Bayesian Statistics
Bayesian statistics compares groups by calculating the probability that one variant outperforms another. Unlike traditional methods that rely on p-values and fixed hypothesis testing, Bayesian statistics provides direct probability estimates that align with how teams make decisions.
How Bayesian analysis works
Bayesian methodology uses three core concepts to evaluate experiment results:
- Priors: your initial expectations about a parameter or hypothesis before you collect data. Amplitude Experiment uses uninformative priors to remain neutral about expected outcomes. For binary metrics, Amplitude uses a Beta(1,1) prior (a uniform distribution). For continuous metrics, Amplitude uses an uninformative normal prior.
- Likelihoods: the probability of observing the collected results given a particular set of parameter values. As users interact with your variants, the likelihood function incorporates the observed data into the analysis.
- Posteriors: the result of combining priors with observed likelihoods to produce updated beliefs about experiment outcomes. The posterior distribution shows the most likely values and the uncertainty around those estimates. The posterior forms the basis for all metrics in Amplitude Experiment, including relative lift, absolute lift, and variant means.
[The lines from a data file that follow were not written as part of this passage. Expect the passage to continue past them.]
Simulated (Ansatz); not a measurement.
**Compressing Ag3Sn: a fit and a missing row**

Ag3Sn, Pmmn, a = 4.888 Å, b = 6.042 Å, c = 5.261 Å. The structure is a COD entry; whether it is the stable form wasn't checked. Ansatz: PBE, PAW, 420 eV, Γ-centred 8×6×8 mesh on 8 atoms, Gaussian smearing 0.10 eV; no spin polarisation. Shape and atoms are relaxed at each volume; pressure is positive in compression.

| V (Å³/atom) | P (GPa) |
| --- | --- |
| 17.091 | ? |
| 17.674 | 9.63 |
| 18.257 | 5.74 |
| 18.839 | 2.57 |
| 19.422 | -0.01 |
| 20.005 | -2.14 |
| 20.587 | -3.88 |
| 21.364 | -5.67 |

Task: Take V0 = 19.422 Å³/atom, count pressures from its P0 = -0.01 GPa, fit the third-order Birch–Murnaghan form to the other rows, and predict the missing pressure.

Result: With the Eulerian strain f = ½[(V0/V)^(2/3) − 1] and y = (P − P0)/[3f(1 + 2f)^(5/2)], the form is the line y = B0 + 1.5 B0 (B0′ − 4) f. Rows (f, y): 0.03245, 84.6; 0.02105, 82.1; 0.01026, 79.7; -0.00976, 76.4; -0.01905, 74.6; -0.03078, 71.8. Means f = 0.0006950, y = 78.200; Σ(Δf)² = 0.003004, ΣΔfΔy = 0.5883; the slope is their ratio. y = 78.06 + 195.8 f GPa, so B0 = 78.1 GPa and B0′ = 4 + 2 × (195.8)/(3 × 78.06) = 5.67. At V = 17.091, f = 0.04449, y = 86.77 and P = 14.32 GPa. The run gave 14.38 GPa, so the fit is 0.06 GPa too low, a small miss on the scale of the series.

With Bayesian methodology, you can test whether the control mean differs from the treatment mean. Rather than setting an arbitrary significance threshold, you examine the entire distribution of possible outcomes and make decisions that fit your business goals and risk tolerance.
Bayesian statistics treats experimentation as an ongoing process of learning and updating expectations. As you gather more data, the posterior distribution refines to reflect your accumulated knowledge. This approach supports more responsive decisions based on market changes and customer preferences.
Key Bayesian concepts
Review the following concepts to understand Bayesian statistics:
- Chance to Beat Control: the probability that the treatment variant performs better than the control. This differs from the frequentist p-value, which only tells you the probability of seeing your results (or more extreme results) if no true effect exists. Bayesian analysis answers the more intuitive question: "What's the probability this variant is actually better?"
- Credible Interval: the range where the difference between treatment and control means lies with a specified probability. Unlike confidence intervals in frequentist statistics, Bayesian credible intervals directly describe the likely values of the parameter. A 95% credible interval means there's a 95% probability the true difference falls within that range.
- Chance to Be Best: appears when your experiment includes more than two variants. This metric shows the probability that each variant outperforms all other variants. With only two variants, this metric equals the Chance to Beat Control.
When to use Bayesian statistics
Bayesian methods work well when you want continuous insight into your experiment's performance. They're valuable when you need to incorporate prior knowledge, make decisions with smaller sample sizes, or require probability statements that directly answer business questions like "How likely is this variant to succeed?"
For teams running standard product experiments with straightforward decision criteria, Amplitude Experiment defaults to sequential testing, which offers fast results with strong false positive control. You can switch to Bayesian analysis at any point to gain additional perspective on your experiment outcomes.
Set up Bayesian statistics
To use Bayesian statistics for your experiment, complete the following steps:
- Go to your Experiments page.
- Open an existing experiment or click Create Experiment.
- Scroll to Advanced (Optional) settings, then click Stats Preferences.
- Click the Statistical Method dropdown and select Bayesian.
If your experiment is already running, switch to Bayesian analysis in the Experiment Results Chart. Click the gear icon, then Statistical Method, then select Bayesian.
Configure the Chance to Outperform Threshold
You can adjust the Chance to Outperform Threshold from 0% to 100%. Because Amplitude conducts a two-tailed Bayesian test, setting this threshold at 95% means your experiment reaches significance when the chance to outperform meets or exceeds 97.5%, or falls at or below 2.5%. This corresponds to a 95% credible interval.
How posterior-based metrics work
All metrics in Bayesian analysis (relative lift, absolute lift, and mean values) come from the posterior distribution. For example, with one exposure and zero conversions, the control mean displays as 33.3% because the prior adds one conversion and one non-conversion, producing a posterior mean of (0+1) / (1 + 1 + 1).
To view the mean without the prior distribution's influence, hover over the metric in the Analysis section. The mean over time chart shows the posterior mean in cumulative view and the raw mean of the data in non-cumulative view.
Minimum data requirements
To produce reliable results, Amplitude Experiment applies minimum thresholds before showing credible intervals and Chance to Beat Control:
- Binary metrics: at least 25 conversions and 100 exposures in each variant.
- Numeric metrics: at least 100 exposures in each variant.
False positive control and multiple comparisons
Bayesian statistics doesn't guarantee false positive control in the traditional sense. Amplitude disables Bonferroni correction when you use this method. Instead, Bayesian analysis controls expected loss, providing a more nuanced approach to decision-making under uncertainty. This approach follows established research on Bayesian multiple comparison methodology.
Custom priors
Click the 3 vertical dots icon for each metric. Then toggle on the "Customize the Prior". Set the parameters of the prior.
Limitations
Amplitude Experiment's Bayesian implementation doesn't support CUPED (variance reduction).